For the first edition of StoryNotes, I wanted to focus on Lemon’s character, since she’s the heroine of my debut novel, as well as a challenging personality to write. If you haven’t read the book, this post doesn’t include any spoilers, so proceed!
A (RELUCTANT) STAR IS BORN
When I first had the story idea for Lemon Lavender, it came from asking this question: What would it be like if you had this flashing neon sign of a name, but wanted to be invisible? I immediately landed on a name for my character—a mash-up from two commercials during a TV show I was watching—and Lemon Lavender was born. I loved the name immediately, and it never changed throughout the course of my writing and editing. Originally, the title of this novel was just Lemon Lavender, but as I got deeper into it, I realized that adding “Is Not Fine” had a better ring to it, and it provided a sense of what the novel was about—a girl struggling with life.
While she might’ve had that unforgettable name, what Lemon didn’t have was a personality. And I wanted it that way. Enter the challenge of writing a character who doesn’t have a lot going on to draw readers into her story. I was nervous about this, because some of the most fantastic books feature characters who leap off the page from the very start. Would anyone want to stick with Lemon for the novel if she wasn’t all that interesting?

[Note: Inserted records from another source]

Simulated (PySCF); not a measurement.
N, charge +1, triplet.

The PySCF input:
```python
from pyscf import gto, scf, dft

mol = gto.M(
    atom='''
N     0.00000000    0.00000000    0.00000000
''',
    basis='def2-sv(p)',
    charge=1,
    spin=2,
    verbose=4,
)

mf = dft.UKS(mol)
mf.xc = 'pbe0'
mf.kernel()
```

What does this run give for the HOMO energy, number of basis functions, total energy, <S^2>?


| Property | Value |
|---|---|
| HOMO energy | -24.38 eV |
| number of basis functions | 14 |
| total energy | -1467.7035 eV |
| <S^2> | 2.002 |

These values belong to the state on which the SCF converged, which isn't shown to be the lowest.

“Desperately, I look down at my own clothes: a generic long-sleeve shirt in blue; basic jeans with no swirls, sequins, bling, or bedazzles; shoes—just black Converse, not too clean, not too dirty. Overall, I don’t strive to be ugly or pretty. Just plain and vanilla with a large dose of invisible.”
A PERSON OF INTEREST
This was the difficulty—making Lemon have enough of personality so that you, the reader, wouldn’t get bored. (And I, the writer, wouldn’t nod off while writing about her.) Because Lemon wants to be invisible, she never gets involved in school activities or bringing attention to herself through academic success. This made her different from female YA characters who start their journey with a lot of goals, like to succeed in advanced placement classes and extracurricular activities. I needed Lemon to be the opposite of that, in order to give her a point to grow.
So I started with a few things she did like—slushees and her best friend. Add in some dry humor and a healthy hate for gym and running, and I had the basis for a character who I think is like a lot of younger people…someone who isn’t sure what they like, because they just haven’t had a chance to find out. Someone who doesn’t have a passion, doesn’t know what they want to be when they grow up, and isn’t gifted in a particular sport or hobby.
“There’s nothing wrong with her, but like me, she isn’t flashy. She doesn’t wear short skirts and a lot of makeup like Marisol or flirt shamelessly like Chelsea. We aren’t cheerleaders or jocks or anything else that draws attention. Neither of us fills any superlative, like best-looking or most outgoing. We’re just regular girls.”
As a “regular girl” myself, I hoped that readers would be able to see themselves in Lemon, just as I did. And as she encounters turmoil and heartache, that they could root for her to finally realize who she wants to be.
We all go through this, and oftentimes, continue to go through it as we change and experience new things. While Lemon was a tough character to write since she didn’t come with a fully-formed personality, she taught me that we are all multi-faceted, even if we don’t have a particular way of identifying ourselves. Those of us who tend to like shadows are just as interesting as those who get the spotlight.